GMDH was invented by Prof. A.G. Ivakhnenko from the Institute of Cybernetics, Ukrainian Academy of Sciences, Kiev (the Ukraine, former USSR).  The most detailed English description of both the essence and the applications of GMDH can be found in the book edited by Farlow  (refer to References).


Note:  Whenever the notation X^2 appears in the following documentation, it refers to X squared.  X^3 refers to X cubed, etc.


Unfortunately, even this description does not explain how to apply GMDH successfully.   The reason is that GMDH involves many different parameters, and there is no "standard" set of these parameters.  The following will explain both GMDH and its implementation in NeuroShell 2.


The main idea behind GMDH is that it is trying to build a function (called a polynomial model) which would behave in such a way that the predicted value of the output would be as close as possible to the actual value of output.  For many end users it may be more convenient to have such a model, which is able to make predictions using familiar polynomial formulas that are widely understood .  In NeuroShell 2, GMDH is formulated as a neural network architecture, and is called a polynomial network.  However, the model that results is a standard polynomial function.


The most common approach to solving such models is to use regression analysis.  The first step is to decide the type of polynomial that regression should find.


For example, a good idea is to choose powers of input variables along with their covariants and trivariants as terms of the polynomial:


{x1, x2, x3, ..., x1^2, x2^2, x3^2, ..., x1x2, x1x3, ..., xn-1xn, x1x2x3, ...}


The next step is to construct a linear combination of all of the polynomial terms with variable coefficients.  The algorithm determines values of these coefficients by minimizing the squared sum (over all samples) of differences between sample outputs and model predictions.


Because descriptions of linear and nonlinear regression can easily be found in any math textbook, this description only includes the basics of the method as it is used in GMDH.


The main problem when utilizing regression is how to choose the set of polynomial terms correctly.  How complex should the terms be?  For example, if you include in the model polynomials of one variable, what should be the largest degree of the polynomial?  Should it be 10, or should the model evaluate terms such as x^13, or maybe limit consideration to terms such as x^5 and lower? GMDH works better than regression by answering these questions short of trying all possible combinations.


Selection Criterion

The decision about the quality of each model must be made using some numeric criterion.


The simplest criterion (a form of which is used in linear regression analysis) is the sum (over all samples) of the squared differences between the actual output and the models prediction divided by the sum of the squared actuals.  This is called the Normalized Mean Squared Error or Norm. MSE (sometimes called Training Squared Error or TSE in the literature).

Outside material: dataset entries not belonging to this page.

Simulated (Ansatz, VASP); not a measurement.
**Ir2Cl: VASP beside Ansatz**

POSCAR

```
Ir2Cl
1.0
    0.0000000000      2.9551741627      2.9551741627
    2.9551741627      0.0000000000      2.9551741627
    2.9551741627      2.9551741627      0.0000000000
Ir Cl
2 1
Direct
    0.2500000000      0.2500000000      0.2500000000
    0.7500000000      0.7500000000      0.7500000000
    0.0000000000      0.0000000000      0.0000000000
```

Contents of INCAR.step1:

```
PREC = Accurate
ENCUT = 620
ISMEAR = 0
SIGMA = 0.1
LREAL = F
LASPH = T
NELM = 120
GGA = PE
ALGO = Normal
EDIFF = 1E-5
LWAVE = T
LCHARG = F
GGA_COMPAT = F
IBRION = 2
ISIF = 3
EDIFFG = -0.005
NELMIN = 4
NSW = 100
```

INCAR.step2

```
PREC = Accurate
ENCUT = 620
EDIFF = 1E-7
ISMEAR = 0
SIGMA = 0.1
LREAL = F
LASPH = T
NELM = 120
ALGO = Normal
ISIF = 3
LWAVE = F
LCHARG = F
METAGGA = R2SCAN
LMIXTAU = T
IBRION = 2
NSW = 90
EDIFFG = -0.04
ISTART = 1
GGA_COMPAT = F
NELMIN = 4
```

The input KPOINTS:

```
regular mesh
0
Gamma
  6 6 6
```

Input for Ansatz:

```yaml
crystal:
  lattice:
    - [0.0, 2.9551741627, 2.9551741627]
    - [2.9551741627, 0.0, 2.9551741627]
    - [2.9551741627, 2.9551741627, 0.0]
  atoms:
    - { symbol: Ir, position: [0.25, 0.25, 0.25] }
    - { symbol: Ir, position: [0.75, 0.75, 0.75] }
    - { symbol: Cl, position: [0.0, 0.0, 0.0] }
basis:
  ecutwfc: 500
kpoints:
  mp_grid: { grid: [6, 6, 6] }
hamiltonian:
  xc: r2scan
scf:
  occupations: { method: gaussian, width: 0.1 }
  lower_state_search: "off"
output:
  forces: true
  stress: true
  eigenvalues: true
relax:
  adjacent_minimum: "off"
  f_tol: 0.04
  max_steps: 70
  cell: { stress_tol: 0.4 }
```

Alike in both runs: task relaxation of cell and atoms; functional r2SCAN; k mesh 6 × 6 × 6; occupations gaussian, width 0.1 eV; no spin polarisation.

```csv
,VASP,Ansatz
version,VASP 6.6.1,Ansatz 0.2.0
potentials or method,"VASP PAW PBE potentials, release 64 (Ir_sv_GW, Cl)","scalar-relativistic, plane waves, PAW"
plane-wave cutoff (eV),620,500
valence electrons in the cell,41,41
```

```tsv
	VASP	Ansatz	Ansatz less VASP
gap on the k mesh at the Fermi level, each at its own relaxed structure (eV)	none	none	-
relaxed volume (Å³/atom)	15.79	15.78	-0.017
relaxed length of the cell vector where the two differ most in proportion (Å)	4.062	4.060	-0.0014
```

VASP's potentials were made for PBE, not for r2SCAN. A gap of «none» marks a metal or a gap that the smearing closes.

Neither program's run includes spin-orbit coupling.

However, if you try to use only the Norm. MSE on real data (or even on model data with some noise added), you will see that the Norm. MSE value gets smaller and smaller as long as you add extra terms to the model.  The more complex the model, the more exact it is.  This is always true if you use only Norm. MSE, which determines the quality of the model by evaluating the same information you have already used to build the model.  This results in an "overcomplex" model or model overfit, which means the model does not generalize well because it pays too much attention to noise in the training data.  This is similar to overtraining other neural nets.


To avoid this danger, you need to use a more powerful criterion which is based upon information other than that which was used to build the evaluated model.  There are several ways to define such criteria, which we call Selection Criteria.


For example, you may compute the squared sum of differences between the known output and model prediction over some other set of experimental data (a test set).  In GMDH this criterion is called Regularity.  It is the Calibration feature as applied to GMDH.  Another way to avoid overfitting is to introduce a penalty for model complexity.  This is called the Predicted Squared Error (PSE) criterion introduced by A.R.Barron.


Theoretical considerations show that you should stop increasing model complexity when the Selection Criterion reaches a minimum value.  This minimum value is a measure of model reliability.


For more detailed information concerning different types of GMDH selection criteria and their properties, please refer to GMDH Advanced Training Criteria.


The method of searching for the best model based upon testing all possible models is usually called the "combinatorial GMDH algorithm".  It is sometimes used for simple problems or when the user has some a priori information about what the polynomial terms should look like.  However, it is clear that complete testing for a problem with many inputs and a large set of polynomial terms is practically impossible, because it would take too much time.  This is not the GMDH implemented in NeuroShell 2.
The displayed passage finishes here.